At the end of each year during winter (phase 8), the monsters arrive and players will need to tot up their total military strength along with the reinforcements from the king (based on a 1d6 die roll) and compare it to the monster’s forces. Winners lose resources, victory points or even buildings and winners gain generally small victory bonuses. The overall victor gains an additional victory point as well.

Actual Gameplay: Kingsburg’s actual gameplay can be considered quite fun. A number of aspects make it stand out as a great gateway or medium weight board game including:

catch up mechanisms

As mentioned, phases 1 and 5 are dedicated to acknowledging the weakest player and then providing them a benefit. In phase 1, they receive an additional white die for influencing advisors while phase 5 provides the King’s Envoy that allows a player to influence an already influenced advisor or to ‘double-build’ during a turn.
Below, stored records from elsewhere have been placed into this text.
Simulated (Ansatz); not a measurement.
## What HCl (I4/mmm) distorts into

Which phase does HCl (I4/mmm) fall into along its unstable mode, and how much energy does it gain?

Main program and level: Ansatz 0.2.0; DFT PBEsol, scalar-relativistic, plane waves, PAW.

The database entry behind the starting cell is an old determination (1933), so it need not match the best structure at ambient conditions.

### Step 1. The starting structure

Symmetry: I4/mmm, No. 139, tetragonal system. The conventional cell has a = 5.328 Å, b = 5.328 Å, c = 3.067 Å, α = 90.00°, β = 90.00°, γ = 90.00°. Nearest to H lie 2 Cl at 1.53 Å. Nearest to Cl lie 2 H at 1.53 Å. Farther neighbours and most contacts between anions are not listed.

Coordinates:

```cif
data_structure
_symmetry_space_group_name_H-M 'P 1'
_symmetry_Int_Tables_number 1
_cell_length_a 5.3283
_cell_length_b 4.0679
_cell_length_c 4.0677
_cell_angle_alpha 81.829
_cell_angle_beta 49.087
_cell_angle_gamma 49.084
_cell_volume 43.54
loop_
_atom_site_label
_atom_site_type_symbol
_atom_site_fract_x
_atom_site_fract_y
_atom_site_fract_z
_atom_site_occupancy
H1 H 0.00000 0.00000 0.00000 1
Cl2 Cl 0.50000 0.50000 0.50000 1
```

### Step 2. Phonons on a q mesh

Also, the game is well balanced to allow even players with bad rolls to do well e.g. the turn order is based on lowest to highest, allowing players who rolled badly first pick.


Since an advisor can only be influenced once, it behooves players to watch what other players have rolled to ‘counter’ the initiatives of other players. However, because this interaction is not a direct confrontation (as per wargames), it seems to certainly generate less antagonism.

Strategic decision making

Players are faced with two major strategic decisions during the game : which development path to continue down and how strong an army should they build. Both decisions will affect their long-term use of resources, with short-term tactical decisions during the influence phase.

One aspect of the actual gameplay that cropped up pretty fast was that there did not seem to be a huge number of choices in terms of optimal builds. While there are 5 tracks to choose from, only a couple of tracks seem to work out well in the long-term – which in a larger game will have 3 players using the same strategy at the same time.

Luck is an obvious factor in the game – it doesn’t matter how good your strategy is, bad rolls can still sink you. Certain strategies (e.g. the Merchant Guild development route) are more susceptible to bad rolls than others, but it is interesting to note that even the worst rolling player in our game ended up only 10 points back.

Lastly, downtime can be a major problem with the game – because players have to consider the dice rolled by others as well as their own options, analysis paralysis is a definite danger.

Conclusion: Kingsburg in my view is a game that has a lot of potential and is certain to hit the table often with my group. It feels in some parts like a ‘lighter’ version of Louis the XIV – no one walks out of our gaming sessions complaining of a fried brain after Kingsburg! The added need to balance development of soldiers against the invading hordes gives it a nice fantasy feel to it as well and I certainly do like the ‘catch-up’ mechanisms added to the game. In my view, it’s a great mid-level strategy game for players who want more choices in their board games.

Spam, spam, spam

Seriously, I’m almost hoping that the blog doesn’t ever get too high on the search engines. As it is, I have to deal with Spam on a regular basis.  A few hints for spammers:

  • a list of links is never going to be approved
  • generic comments that seem vaguely plausible might make me stop to review, but  you still aren’t going to get approved;
  • if your website URL makes me NOT want to click on it

If not for the fact that some people might get offended, I might even post (with nofollow’s of course) some of that spam for pointing and laughing at.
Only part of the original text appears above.